It may not be as exotic as some, but the stellar sight that still give me such a buzz is the Plough. Plain old Ursa Major. As a boy, I read avidly every book on astronomy I could find, loved the pictures of celestial objects and constellations, the rings of Saturn, glowing gas clouds, the sheer size and drama of it all. I lived in a built up area of Glasgow, so dark skies were relatively rare, and this was in pre-Clean Air Act times. Fogs. Intense sodium street lights that made the clouds seem to glow orange by themselves. I had great difficulty identifying constellations, by which I mean, I couldn't identify any at all. Partly, it was not having an idea of scale, partly the poor seeing conditions, and partly having no one I knew who was at all interested or familiar with it, to set me out. So all of my astronomy learning was from books and pictures.

One day, my family moved house, to a larger place, about a mile or so away. All our things were packed and transported, and on the evening of that day, I was walking away from our old house, over the small field I used to play on, and I looked back at our old house in the distance. And there I saw it. Hanging high above the roof, like it was on invisible strings, the Plough, suspended and gleaming like seven diamonds. In all of half a century of stargazing, it is my most memorable and most thrilling moment. 

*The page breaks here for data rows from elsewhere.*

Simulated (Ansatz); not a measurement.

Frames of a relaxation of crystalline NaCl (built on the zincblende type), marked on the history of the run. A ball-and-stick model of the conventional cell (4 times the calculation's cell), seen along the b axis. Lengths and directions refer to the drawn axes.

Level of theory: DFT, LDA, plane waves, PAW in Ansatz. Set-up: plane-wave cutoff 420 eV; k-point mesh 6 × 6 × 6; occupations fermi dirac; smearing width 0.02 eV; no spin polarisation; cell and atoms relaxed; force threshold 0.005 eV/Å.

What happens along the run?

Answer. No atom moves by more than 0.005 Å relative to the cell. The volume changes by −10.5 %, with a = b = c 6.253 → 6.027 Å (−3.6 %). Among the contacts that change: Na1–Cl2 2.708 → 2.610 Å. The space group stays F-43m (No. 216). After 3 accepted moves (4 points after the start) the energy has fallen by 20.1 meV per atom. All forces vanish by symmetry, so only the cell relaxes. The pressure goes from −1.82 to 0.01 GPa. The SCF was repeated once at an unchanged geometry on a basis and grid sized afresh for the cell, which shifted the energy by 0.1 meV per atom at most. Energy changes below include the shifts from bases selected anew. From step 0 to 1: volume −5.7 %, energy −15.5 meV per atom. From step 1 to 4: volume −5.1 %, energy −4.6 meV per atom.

Once you have the Plough, of course, you have everything else in time. But my second favourite sight is an arrangement of stars that I now know belong to a constellation I didn't back then. It was in the days before I first recognised the Plough. I'd been to the house of an old school chum, Lawrence, and we'd been out riding our bicycles during the day, then 'fixing' them late into the night. I set off home, well after midnight (this was in the days when being out after 7pm wouldn't result in search parties), pushing my bicycle because I'd 'fixed' it unfit for riding, leaving me a three mile walk. I looked back towards Lawrence's house, and high in the sky, I spotted an arrangement of three stars, with a fourth some distance perpendicular, and it looked to me like a short longbow at full stretch. I thought I'd discovered Sagittarius, but when I got home, and consulted my Popular Star Atlas, it wasn't anything like Sagittarius. If only I'd know what to look for ... But in the explorations that followed the discovery of the Plough, I at last recognised it as the Belt of Orion, with Rigel. And now, whenever I see Orion, I look at the Belt, and Rigel, as though they were a constellation-within-a-constellation, and think of my old friend Lawrence, who died many years ago, far too young.

It's the Moon of course. How could it not be the Moon, after all those books and maps and pictures, and the object I turned my first ever telescope to? It was a cardboard-tubed refractor with a 38mm glass and a fixed eyepiece on a wobbly drawtube, and that was when I discovered the trickiness of inverted images, and how trickier it was to compensate for sidereal drift upside down. Not to mention that, all my learning of strange new words having come from books and not TV, 'sidereal' was not pronounced   sid'-er-ee'-al. The full Moon was a disappointment of glare, but crescents and quarters, that's when it came alive! When you're fourteen, you can be a schoolboy Galileo!

My fourth celestial favourite? Patrick Moore. As a boy, I devoured his books avidly, especially the Guide to the Moon he wrote with H.P. Wilkins, and even his science fiction storybooks. He was the voice of astronomy, such a cinderella scientific pursuit in those days, and it's hard to imagine the state of present-day amateur astronomy without his influence and enthusiasm. There's been no one like him since, and from my boyhood days, the only other writer who has come close in inspiration was Leslie Peltier.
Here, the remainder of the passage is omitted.